Crowdfunding may yet become a reality in North Carolina with the filing of a new bill in the state Senate on Wednesday. It’s called PACES, or “Providing Access To Entrepreneurs/Small Business.”

Legislation also has been introduced in the House.

With bills on the agenda in both houses, perhaps the politicos will keep legislation apart from the ongoing squabble over economic incentives that ended up derailing bipartisan-supported crowdfunding a year ago.

Entrepreneurs and people looking to invest in startups can only hope the General Assembly will keep crowdfunding separate from the incentives debate, which continues to rage.

Senators Tamara Barringer, Ralph Hise and Rick Gunn are the primary backers of the North Carolina Providing Access to Capital for Entrepreneurs and Small Business Act (S481.)

You can read the details here:

Triangle angel investor and entrepreneur Mark Easley and others have been lobbying for crowdfunding the past two years. Gov. Pat McCrory and his administration also support the new means of funding startups.
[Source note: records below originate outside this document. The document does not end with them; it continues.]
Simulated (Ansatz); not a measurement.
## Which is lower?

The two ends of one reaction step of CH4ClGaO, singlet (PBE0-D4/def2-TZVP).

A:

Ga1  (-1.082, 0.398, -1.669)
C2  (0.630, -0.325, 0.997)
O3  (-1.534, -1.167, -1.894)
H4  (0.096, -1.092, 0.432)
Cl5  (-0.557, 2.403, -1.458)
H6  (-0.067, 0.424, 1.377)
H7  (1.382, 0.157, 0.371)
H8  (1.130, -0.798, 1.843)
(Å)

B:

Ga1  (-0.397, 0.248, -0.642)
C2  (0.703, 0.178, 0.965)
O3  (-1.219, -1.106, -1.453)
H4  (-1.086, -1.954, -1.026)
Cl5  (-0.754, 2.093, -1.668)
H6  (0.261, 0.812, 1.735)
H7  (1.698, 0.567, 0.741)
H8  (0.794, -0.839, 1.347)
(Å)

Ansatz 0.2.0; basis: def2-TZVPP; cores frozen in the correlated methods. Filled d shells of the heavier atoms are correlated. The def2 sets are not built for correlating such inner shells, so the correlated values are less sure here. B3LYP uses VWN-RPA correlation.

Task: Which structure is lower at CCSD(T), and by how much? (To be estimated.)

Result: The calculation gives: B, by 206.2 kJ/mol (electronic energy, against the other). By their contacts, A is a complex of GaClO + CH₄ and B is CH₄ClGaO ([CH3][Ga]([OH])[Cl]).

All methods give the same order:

As Easley notes in a blog, the new bill reflects a broad effort to get the bill passed. And as he notes – importantly – it’s a “stand alone” bill.

“Senate Bill S481 is the stand alone version of the NC JOBS/PACES Act that our working group reviewed and recommended back in January, and that the Governor and Commerce Secretary Skvarla have been promoting. The working group consists of the NC JOBS/PACES Act private sector team of attorneys and crowdfunding business experts, the NC Secretary of State Securities Division, and the NC Commerce Department. This bill is based on the original NC JOBS Act, with some enhancements recommended by the working group,” Easley writes.

Companies could raise as much as $2 million and promote the investments over the Internet, assuming proper disclosure rules are followed.

“Non-accredited” investors also can play, potentially adding hundreds of thousands of people to the investment crowd.

Here’s the definition of “non-accredited investor,” according to Investopedia:

“An investor who does not meet the net worth requirements for an accredited investor under the Securities & Exchange Commission’s Regulation D. A non-accredited individual investor is one who has a net worth of less than $1 million (including spouse) and who earned less than $200,000 annually ($300,000 with spouse) in the last two years.”

Accredited (high net-worth individuals) and non-accredited backers can put as much as $5,000 into a company per year.

“This is a financial investment model that is well understood by the start-up investment and small business services community,” Easley says of the bill. “The NC PACES Act is also compatible with crowdfunding initiatives at the Federal level and with those being implemented in other states.”